Tomatoes Are Not From Italy – Learn Stuff
When I think of Italian cuisine, tomatoes seem to often be an important ingredient. It turns out that Italy didn’t have access to tomatoes until a few hundred years ago. The Italians weren’t even the first European culture to regularly use them as food. Although considered a vegetable for culinary purposes, tomatoes are technically a fruit – berries to be exact.
Like many common foods today, tomatoes weren’t known to most of the world until the Spanish got the the Americas. Their origins go back to Central and South America, and were heavily used by the Aztecs. By the 16th century, the fruit was dispersed globally by Spanish ships and today the largest producers are China, India, European Union, Turkey, and the United States.

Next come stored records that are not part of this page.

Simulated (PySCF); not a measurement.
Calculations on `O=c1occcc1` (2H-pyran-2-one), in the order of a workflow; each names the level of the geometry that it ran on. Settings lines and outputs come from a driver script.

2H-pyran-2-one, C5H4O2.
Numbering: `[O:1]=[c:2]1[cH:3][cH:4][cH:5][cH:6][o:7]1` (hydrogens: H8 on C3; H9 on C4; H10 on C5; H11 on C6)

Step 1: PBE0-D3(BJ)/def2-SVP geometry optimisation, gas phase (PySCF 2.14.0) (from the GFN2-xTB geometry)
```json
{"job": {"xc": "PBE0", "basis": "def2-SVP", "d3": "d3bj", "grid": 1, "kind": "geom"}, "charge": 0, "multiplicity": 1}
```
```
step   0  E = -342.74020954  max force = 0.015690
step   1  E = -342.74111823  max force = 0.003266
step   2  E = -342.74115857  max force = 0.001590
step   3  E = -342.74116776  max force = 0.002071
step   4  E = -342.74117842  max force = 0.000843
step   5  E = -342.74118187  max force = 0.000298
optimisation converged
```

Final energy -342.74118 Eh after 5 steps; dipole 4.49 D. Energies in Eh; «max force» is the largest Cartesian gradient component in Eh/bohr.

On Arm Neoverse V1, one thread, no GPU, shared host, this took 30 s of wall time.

The modern English word tomato comes directly from the Spanish tomate, which explains why the British say “toh-MAH-toh” instead of “toh-MAY-toh”. Although generally thought of as relatively large, round, and red; tomatoes come in all kinds of sizes, shapes, and colors.
Before the Italians incorporated tomatoes into things like pizza and lasagna, the Spanish were eating them on a regular basis. Originally, in places like Florence, tomato plants were strictly ornamental and used simply to decorate the home.
Although they’ve been available in North America for thousands of years, it took until the 18th century for tomatoes to take hold in what would become the United States. Thomas Jefferson had eaten some in Paris and sent seeds home. Because tomatoes are part of the nightshade family, many people may have thought they might be poisonous.
You may think of Italian food or that big tomato fight in Spain, but it all started long before Europeans ever set foot in the Americas.